CNN published an exclusive statement from Trump’s longest-serving White House chief of staff, John Kelly, on Monday, purporting to “confirm” the Atlantic’s election-season hit piece from three years ago. The media, it seems, is going to run the exact same inference campaign it conducted in 2020.
Trump, according to the anonymously sourced story from Atlantic Editor-in-Chief Jeffrey Goldberg, disparaged the graves of WWI veterans on a trip to France. According to The Atlantic, the president canceled a visit to the Aisne-Marne American Cemetery outside of Paris in 2018 because of his hair.
Though numerous outlets including NBC News, The Guardian, The Washington Post, Axios, and The New York Times contend that Kelly had “confirmed” the stories, a closer reading tells us something different. “What can I add that has not already been said?” the former chief of staff told CNN’s Jake Tapper, prefacing his statement before mentioning the alleged Aisne-Marne incident. That is not a confirmation, but a retelling.
“[Trump] blamed the rain for the last-minute decision, saying ‘the helicopter couldn’t fly’ and that the Secret Service wouldn’t drive him there. Neither claim was true,” Goldberg wrote without a single on-the-record source three years ago.
Federalist Editor-in-Chief Mollie Hemingway covered the saga in her book on the 2020 election, “Rigged: How the Media, Big Tech, and the Democrats Seized Our Elections.“
“In fact, both claims were true,” she wrote. “A visit by helicopter was deemed unsafe by military officials because of low cloud cover, and so was a drive through crowded Paris streets and the winding country roads from Paris to the site of the cemetery about fifty miles outside of the city.”

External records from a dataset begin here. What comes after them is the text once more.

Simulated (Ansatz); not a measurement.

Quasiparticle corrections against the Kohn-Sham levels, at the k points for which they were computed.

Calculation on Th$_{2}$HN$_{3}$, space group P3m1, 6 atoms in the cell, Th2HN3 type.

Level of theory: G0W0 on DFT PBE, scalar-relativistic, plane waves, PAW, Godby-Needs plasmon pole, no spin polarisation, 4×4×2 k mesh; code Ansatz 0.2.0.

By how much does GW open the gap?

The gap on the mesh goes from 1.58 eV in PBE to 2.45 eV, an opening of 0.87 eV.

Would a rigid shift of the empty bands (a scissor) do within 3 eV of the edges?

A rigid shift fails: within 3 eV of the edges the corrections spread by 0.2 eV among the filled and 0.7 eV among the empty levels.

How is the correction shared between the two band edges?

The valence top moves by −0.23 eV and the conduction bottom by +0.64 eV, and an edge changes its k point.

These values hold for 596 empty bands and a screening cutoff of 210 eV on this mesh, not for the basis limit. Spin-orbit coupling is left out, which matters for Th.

Even John Bolton, who was Trump’s National Security Adviser during the trip and who later capitalized on anti-Trump sentiment upon leaving the White House, disputed The Atlantic’s account.
“The weather was bad, and Kelly and I spoke about whether to travel as planned to the Chateau-Thierry Belleau Wood monuments and nearby American Cemeteries, where many US World War I dead were buried,” Bolton wrote in his White House memoir.
Marine One’s crew was saying that bad visibility could make it imprudent to chopper to the cemetery. The ceiling was not too low for Marines to fly in combat, but flying POTUS was obviously something very different. If a motorcade was necessary, it could take between ninety and a hundred and twenty minutes each way, along roads that were not exactly freeways, posing an unacceptable risk that we could not get the President out of France quickly enough in case of an emergency. It was a straightforward decision to cancel the visit but very hard for a Marine like Kelly to recommend, having originally been the one to suggest Belleau Wood… Trump agreed, and it was decided that others would drive to the cemetery instead.
But “Trump,” according to Goldberg’s tale, “rejected the idea of the visit because he feared his hair would become disheveled in the rain, and because he did not believe it important to honor American war dead.”
“Why should I go to that cemetery?” Goldberg’s anonymous sources claimed Trump said. “It’s filled with losers.”
Goldberg also published allegations from anonymous sources that Trump issued more derogatory comments about deceased Arizona Republican Sen. John McCain, telling White House staff in 2018 “we’re not going to support that loser’s funeral.”
Kelly’s statement Monday marks the only time a source has gone on record to support Goldberg’s allegations, which, at this point, one might conclude were probably planted by Kelly in the first place.
While Goldberg’s story can now count one anti-Trump source on record — offering a “confirmation” that wasn’t actually a real confirmation at all — nearly two dozen officials from the Trump White House reportedly called the hit piece false.
Given Trump’s enthusiastic visits with military service members and to memorial sites throughout his presidency, the Atlantic story also defies common sense.